Employers need to think about diversity in the workplace to not only attract the best talent, but to keep the talent they already have.
Unlocking the female potential remains an uphill challenge for organizations around the world. Studies show that the proportion of female employees decreases with seniority in two-thirds of organizations. Globally, women earn 24 percent less than men, suffer from higher rates of unemployment, and face higher risks of vulnerable employment — work with no formal arrangement that is characterized by low pay, low productivity, and the absence of social protection.

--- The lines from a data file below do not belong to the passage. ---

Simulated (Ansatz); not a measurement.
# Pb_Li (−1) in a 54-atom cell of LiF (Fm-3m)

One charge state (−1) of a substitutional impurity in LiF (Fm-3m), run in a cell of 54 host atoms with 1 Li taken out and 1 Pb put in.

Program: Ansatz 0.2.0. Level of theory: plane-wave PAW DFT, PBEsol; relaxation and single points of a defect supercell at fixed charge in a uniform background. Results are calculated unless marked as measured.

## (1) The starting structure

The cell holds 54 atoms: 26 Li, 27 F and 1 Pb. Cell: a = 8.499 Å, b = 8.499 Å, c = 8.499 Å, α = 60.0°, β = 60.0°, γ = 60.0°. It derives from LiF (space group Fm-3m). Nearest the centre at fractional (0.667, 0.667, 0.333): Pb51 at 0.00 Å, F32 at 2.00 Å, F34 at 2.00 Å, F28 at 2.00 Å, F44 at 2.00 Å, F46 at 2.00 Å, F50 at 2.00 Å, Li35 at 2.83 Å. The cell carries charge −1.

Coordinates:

These figures, while depressing, are not without their irony. Companies with women on their boards outperformed all-male boards by 26 percent over a six-year period according to research by Credit Suisse, demonstrating that a woman in leadership can provide tangible benefits for her organization. Other studies have shown that organizations with diverse and inclusive cultures are 45 percent more likely to experience growth than their homogeneous cousins, and have employees who go the extra mile and are less likely to leave.
Unfortunately, building gender diversity into the workforce is not as simple as playing the numbers game. There is a concern that quotas, whether mandatory or good faith, could hamper equality as there would be a perception that women are hired because of their gender and not on merit. The conversation is not just about women, either. Other stigmatized groups include the elderly, minorities, youth, people with disabilities, and the long-term unemployed.
So what is the recipe for inclusive growth? We can identify three elements:
Agency is the arrangement of choice for turning available work into jobs. Responding to a survey, 62 percent of companies said that if agency work were not an available option, they would not create new jobs. Most would find a solution internally, leaving many vulnerable groups out in the cold without job opportunities.
The International Labor Organization reports that over 60 percent of workers work without a formal employment contract, the so-called shadow economy. The challenge is to bring those people into a better form of work — one characterized by security, equality and decent pay as well as much-needed access to social security, training and employment rights.
Agency work enhances labor participation for vulnerable groups by providing a diversity of contractual arrangements that complement traditional, open-ended contracts, especially for women who typically must work around their family commitments. In the Netherlands, for example, 38 percent of agency workers belong to a vulnerable group; in Finland, 66 percent of agency workers are women.
No one is suggesting that agency work will solve all of our diversity and inclusivity problems, but it is certainly part of the solution. So let's push to get our workers out of the shadow economy and help businesses, through diversity, boost their bottom line!